Twenty of the special paving stones, dedicated to Jews who were deported to Nazi death camps, were stolen from a street in the Rome district of Monti overnight, the association that installed them, Associazione Arte in Memoria, said today.
The stones, created by German artist Gunter Demnig, were laid in Via Madonna dei Monti in January 2012 and devoted to 20 members of the Di Consiglio family.
The family was among the worst affected in Rome, not only in the raid on the Ghetto on October 16, 1943, but also in the raid on March 21, 1944, when more than 20 members of the family were killed or sent to Auschwitz.

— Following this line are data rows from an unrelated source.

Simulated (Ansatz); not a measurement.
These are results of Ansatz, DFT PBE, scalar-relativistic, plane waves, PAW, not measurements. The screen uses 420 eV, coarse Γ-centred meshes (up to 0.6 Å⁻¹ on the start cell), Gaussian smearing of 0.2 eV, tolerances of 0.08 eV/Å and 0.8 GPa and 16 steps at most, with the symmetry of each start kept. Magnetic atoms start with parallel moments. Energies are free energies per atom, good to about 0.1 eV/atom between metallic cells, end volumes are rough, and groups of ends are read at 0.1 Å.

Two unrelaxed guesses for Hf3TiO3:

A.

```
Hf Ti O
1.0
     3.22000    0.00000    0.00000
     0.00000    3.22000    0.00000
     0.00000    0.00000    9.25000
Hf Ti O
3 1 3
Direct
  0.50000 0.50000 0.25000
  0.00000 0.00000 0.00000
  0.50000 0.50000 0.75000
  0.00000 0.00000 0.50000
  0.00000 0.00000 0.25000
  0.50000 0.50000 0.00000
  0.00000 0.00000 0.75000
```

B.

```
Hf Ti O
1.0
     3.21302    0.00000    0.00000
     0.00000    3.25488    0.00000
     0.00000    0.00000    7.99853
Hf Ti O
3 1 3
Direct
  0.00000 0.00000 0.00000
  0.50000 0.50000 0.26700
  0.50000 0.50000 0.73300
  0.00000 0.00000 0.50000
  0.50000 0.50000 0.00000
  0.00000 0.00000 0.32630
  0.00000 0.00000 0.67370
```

Each stone commemorates a Holocaust victim, with a simple inscription on the gold-plated stone, which is laid outside the person's former home.
These stones form just a tiny part of a project that's been running for more than 20 years, spanning eight countries, with over 40,000 stones.
There are – or were – some 200 of the stones in Rome, and dozens in other Italian cities.
Adachiara Zevi, President of the Associazione Arte in Memoria, told Italian media the group had been threatened with the theft of the stones.
“I am overwhelmed, it is an unspeakable thing: this act fulfils the threats that the Association and myself as president received last July,”
“But these stones continue to tell the truth to all those who pass.”
The theft, believed to be an anti-semitic attack, comes as a new EU study reports a rise in attacks against Jews.
Rome mayor Virginia Raggi said on Twitter that the theft was “unacceptable. A gesture that I condemn with force and deep indignation. Memory demands respect.”
Inaccettabile il furto di 20 pietre d’inciampo, realizzate in memoria dei cittadini ebrei deportati nei campi di concentramento, nel rione Monti. Un gesto che condanno con forza e profonda indignazione. La memoria esige rispetto.
— Virginia Raggi (@virginiaraggi) December 10, 2018
The artist behind the project, Cologne-born Gunter Demning, wanted to give back a name to the victims who had been reduced to a number, returning them symbolically to the home and neighbourhood that was snatched from them.
They are called Stumble Stones, Stolpersteine in German, because the idea is that you literally stumble over the slightly raised cobbles, and are forced to remember.
Demning says that stooping down to read the details is a kind of bow of respect to the victims.